In 1960, a sub-ocean earthquake struck near Chile without warning. 15 hours later, there were projections that tsunamis were in the process of crossing the Pacific Ocean, and were about to hit numerous island nations to the north. The tsunami hit Hilo, Hawaii with enormous impact and shook the entire island. It tore down 2 tonnes of boulders from a sea wall, and bent safety railings and parking metres till they touched the ground. Such is only a sample of the enormous amount of damage that a severe tsunami can cause. In total, 61 lives were claimed, and millions of dollars worth of damage had been done. This graphic example of the result of not being prepared for a tsunami was definitely a lesson well learnt. Since then, complicated tsunami evacuation plans and warning sirens have been developed so that a repeat of this would not ever happen in future. Below is a first-hand account of a scientist who was present at the scene. At this part of the extract, he has already seen two large waves which tower above normal sea level by two metres. The water has only just begun retreating.
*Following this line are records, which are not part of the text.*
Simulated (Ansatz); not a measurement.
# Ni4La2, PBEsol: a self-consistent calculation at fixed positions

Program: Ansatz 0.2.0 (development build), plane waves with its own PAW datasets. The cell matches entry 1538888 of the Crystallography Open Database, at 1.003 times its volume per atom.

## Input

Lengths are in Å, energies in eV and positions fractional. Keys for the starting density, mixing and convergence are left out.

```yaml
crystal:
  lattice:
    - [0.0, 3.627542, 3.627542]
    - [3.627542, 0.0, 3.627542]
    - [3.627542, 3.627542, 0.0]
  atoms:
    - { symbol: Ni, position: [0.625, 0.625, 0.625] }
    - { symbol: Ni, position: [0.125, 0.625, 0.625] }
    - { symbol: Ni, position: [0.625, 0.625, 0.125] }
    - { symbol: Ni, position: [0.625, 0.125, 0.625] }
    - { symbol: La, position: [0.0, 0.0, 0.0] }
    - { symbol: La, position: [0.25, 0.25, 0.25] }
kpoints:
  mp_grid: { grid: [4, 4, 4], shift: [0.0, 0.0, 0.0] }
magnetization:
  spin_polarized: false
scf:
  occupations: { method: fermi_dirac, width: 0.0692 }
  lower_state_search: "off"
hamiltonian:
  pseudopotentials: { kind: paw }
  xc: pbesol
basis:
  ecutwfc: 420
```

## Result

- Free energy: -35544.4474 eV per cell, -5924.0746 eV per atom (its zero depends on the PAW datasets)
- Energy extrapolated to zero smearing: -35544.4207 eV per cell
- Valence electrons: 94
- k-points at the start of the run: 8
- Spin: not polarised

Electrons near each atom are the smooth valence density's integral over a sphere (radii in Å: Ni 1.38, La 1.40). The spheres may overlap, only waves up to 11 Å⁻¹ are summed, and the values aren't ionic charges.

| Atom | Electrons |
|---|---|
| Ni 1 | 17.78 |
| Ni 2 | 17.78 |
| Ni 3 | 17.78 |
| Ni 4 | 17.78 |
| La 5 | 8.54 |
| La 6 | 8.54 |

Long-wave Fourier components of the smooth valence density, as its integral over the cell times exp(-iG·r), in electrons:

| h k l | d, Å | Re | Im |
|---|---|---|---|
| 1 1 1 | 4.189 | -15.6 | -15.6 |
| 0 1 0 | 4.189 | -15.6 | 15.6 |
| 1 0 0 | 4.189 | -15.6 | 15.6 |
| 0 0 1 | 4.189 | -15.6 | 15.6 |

“At first there was only a dull rumble, like a distant train coming from the darkness. By 1.02 am all we could hear was the loudening roar as it came closer through the night. Our eye searched for the source of the noise…a pale wall of tumbling water was caught in the dim light.
By 1.04 am a 6 m vertical front of in-rushing water churned past our lookout..........Dull grating sounds were heard as buildings ground together and sharp reports as power poles snapped. Soon, most of the island of Hawaii was in darkness.’
The tsunami that hit Hilo may have long passed, but it will always be remembered in the hearts of the residents here, who almost lost their lives that very night.